In Myanmar, a large proportion of the population is rural and their main livelihood is agriculture. However, according to a survey conducted by IPA, more than half of rural families are landless and women particularly face many obstacles to accessing land. Researchers partnered with Landesa, a nonprofit,  and the Government of Myanmar, to measure the impact of a land allocation program on food security, decision making, land ownership, and women’s land rights. The evaluation will include both a qualitative and quantitative component.

Policy Issue 

About 45 percent[1] of the global world population lives in rural areas and roughly 26 percent[2] of the world population derive their livelihoods from agriculture. Agriculture is a key source of income and employment for the poor and vulnerable populations, especially in Africa and South Asia where 51 percent and 42 percent of the population is employed in the sector.[3] However, in several countries, a significant percentage of the population does not own land, which may contribute to poverty, debt and powerlessness of the majority of rural households. Landlessness could be linked to insufficient land, rapid population growth, low productivity in agriculture, ineffective government policies and colonial heritage. This research will shed light on the impact of land rights interventions on poverty-related outcomes.

Context of the Evaluation 

In Myanmar, a large proportion of the population is rural and their main livelihood is agriculture. Since 2016, the government, as the official owner of all land, has implemented a number of measures to promote rural development, including the revision of land laws, the establishment of institutions to improve the land management system, and the introduction of a land-sharing program.

However, despite having a large representation in the agricultural labor force, women continue to face many obstacles to land access and land decision-making. According to limited data on certification of farmland in Myanmar, 80 percent of farmland records are under a man's name.[4] A recent study in the Ayeyarwady region revealed that women are less aware of their rights and less able to enforce their land rights compared with men. This situation is reinforced by cultural norms that perceived men as the rightful authorities within the household.[5]
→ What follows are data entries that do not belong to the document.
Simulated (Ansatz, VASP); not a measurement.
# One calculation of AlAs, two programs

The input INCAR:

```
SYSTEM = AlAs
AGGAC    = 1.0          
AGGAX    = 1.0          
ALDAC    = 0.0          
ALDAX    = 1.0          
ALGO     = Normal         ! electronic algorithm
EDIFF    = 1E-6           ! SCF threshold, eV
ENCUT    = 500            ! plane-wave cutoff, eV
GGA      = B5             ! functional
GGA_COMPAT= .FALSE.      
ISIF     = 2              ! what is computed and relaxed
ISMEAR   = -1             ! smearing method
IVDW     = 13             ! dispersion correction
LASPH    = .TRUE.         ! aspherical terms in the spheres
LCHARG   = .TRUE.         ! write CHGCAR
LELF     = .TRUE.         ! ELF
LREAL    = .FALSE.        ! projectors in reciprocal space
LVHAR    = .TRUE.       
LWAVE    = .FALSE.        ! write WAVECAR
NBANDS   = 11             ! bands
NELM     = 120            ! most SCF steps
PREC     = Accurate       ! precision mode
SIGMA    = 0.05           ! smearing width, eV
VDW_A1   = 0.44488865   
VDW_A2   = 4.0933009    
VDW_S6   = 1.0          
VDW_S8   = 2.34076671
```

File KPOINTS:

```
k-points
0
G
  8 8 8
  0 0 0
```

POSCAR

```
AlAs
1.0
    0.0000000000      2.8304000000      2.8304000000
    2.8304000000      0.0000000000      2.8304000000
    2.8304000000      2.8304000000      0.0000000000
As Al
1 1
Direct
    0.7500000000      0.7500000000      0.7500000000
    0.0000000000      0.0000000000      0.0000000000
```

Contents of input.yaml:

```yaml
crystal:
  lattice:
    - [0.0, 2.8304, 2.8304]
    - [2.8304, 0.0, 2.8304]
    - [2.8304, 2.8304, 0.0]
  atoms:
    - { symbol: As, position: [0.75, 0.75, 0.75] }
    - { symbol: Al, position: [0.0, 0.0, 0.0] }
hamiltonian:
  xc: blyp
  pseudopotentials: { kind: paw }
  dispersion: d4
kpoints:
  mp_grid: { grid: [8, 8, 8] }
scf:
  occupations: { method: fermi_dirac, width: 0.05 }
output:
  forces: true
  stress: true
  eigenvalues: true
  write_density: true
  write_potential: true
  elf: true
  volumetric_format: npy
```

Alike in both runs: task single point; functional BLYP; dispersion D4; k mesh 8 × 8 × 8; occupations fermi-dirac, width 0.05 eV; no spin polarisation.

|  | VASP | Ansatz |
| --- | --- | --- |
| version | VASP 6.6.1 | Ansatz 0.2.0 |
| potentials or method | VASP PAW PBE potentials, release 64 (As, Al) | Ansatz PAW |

Details of the Intervention 
The Government of Myanmar has announced a policy of land allocation of vacant or unused land to landless households. Researchers will work with Landesa, a non- governmental organization working to secure land rights the world’s poorest, to evaluate the impact of this land allocation program on food security, decision making, land ownership, and women’s land rights.
Landesa has been advising and working with the Government of Myanmar for several years. Landesa’s support for the land allocation program will be guided by a randomized selection of village tracts from among the sites where land is available for such allocation. A pre-intervention baseline survey was conducted between November 2019 and January 2020. Researchers will conduct follow-up surveys and qualitative interviews in 2021 and 2022 to monitor the progress of the intervention and measure changes in the outcomes of interest. The final survey is scheduled for 2022.
Results and Policy Lessons 

Project ongoing; results forthcoming.

Sources

[1] Food and Agriculture Organization. “Statistical Pocketbook 2019”.

[2] Ibid.

[3] Ibid.

[4] Namati. “Gendered Aspects of Land Rights in Myanmar: Evidence from Paralegal Casework”.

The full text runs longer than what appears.